The AC motor commonly consists of two basic parts, an outside stator having coils supplied with alternating current to produce a rotating magnetic field, and an inside rotor attached to the output shaft producing a second rotating magnetic field. The rotor magnetic field may be produced by permanent magnets, reluctance saliency, or DC or AC electrical windings.
Less common, AC linear motors operate on similar principles as rotating motors but have their stationary and moving parts arranged in a straight line configuration, producing linear motion instead of rotation.
The basic working of a motor is based on the fact that when ‘a current carrying conductor is placed in a magnetic field, it experiences a force’.
|Figure 1 - A motor action|
If you take a simple DC motor, it has a current-carrying coil supported in between two permanent magnets (opposite pole facing) so that the coil can rotate freely inside. When the coil ends are connected to a DC source then the current will flow through it and it behaves like a bar magnet, as shown in Figure 1.
As the current starts flowing, the magnetic flux lines of the coil will interact with the flux lines of the permanent magnet.
This will cause a movement of the coil (Figures 1a, 1b, 1c, 1d) due to the force of attraction and repulsion between two fields. The coil will rotate until it achieves the 180° position, because now the opposite poles will be in front of each other (Figure 1e) and the force of attraction or repulsion will not exist.

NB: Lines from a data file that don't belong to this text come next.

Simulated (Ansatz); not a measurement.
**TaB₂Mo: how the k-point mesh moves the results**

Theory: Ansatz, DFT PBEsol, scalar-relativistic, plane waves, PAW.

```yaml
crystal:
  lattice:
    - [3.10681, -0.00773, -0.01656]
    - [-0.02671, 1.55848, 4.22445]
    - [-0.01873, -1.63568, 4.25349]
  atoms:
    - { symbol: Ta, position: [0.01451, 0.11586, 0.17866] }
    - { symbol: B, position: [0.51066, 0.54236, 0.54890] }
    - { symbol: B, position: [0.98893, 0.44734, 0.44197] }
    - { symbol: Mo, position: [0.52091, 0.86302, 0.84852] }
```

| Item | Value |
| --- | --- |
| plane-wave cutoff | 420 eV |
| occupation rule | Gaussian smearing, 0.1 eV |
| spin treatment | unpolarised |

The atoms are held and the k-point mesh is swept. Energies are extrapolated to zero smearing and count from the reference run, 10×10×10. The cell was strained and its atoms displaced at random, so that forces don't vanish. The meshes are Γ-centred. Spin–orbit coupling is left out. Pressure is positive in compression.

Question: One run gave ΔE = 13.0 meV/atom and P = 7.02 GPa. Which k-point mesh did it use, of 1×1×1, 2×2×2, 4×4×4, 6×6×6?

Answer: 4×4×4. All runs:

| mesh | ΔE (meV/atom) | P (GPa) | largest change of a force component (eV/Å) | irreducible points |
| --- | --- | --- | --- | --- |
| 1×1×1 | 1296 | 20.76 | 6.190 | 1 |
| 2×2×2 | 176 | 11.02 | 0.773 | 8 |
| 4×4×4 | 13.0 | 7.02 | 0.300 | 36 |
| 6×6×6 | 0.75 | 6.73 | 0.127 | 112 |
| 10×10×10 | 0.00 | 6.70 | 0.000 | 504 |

The role of the commutator: The commutator brushes just reverse the polarity of DC supply connected to the coil. This will cause a change in the direction of the current of the magnetic field and start rotating the coil by another 180° (Figure 1f).
The brushes will move on like this to achieve continuous coil rotation of the motor.
Similarly, the AC motor also functions on the above principle; except here, the commutator contacts remain stationary, because AC current direction continually changes during each half-cycle (every 180°).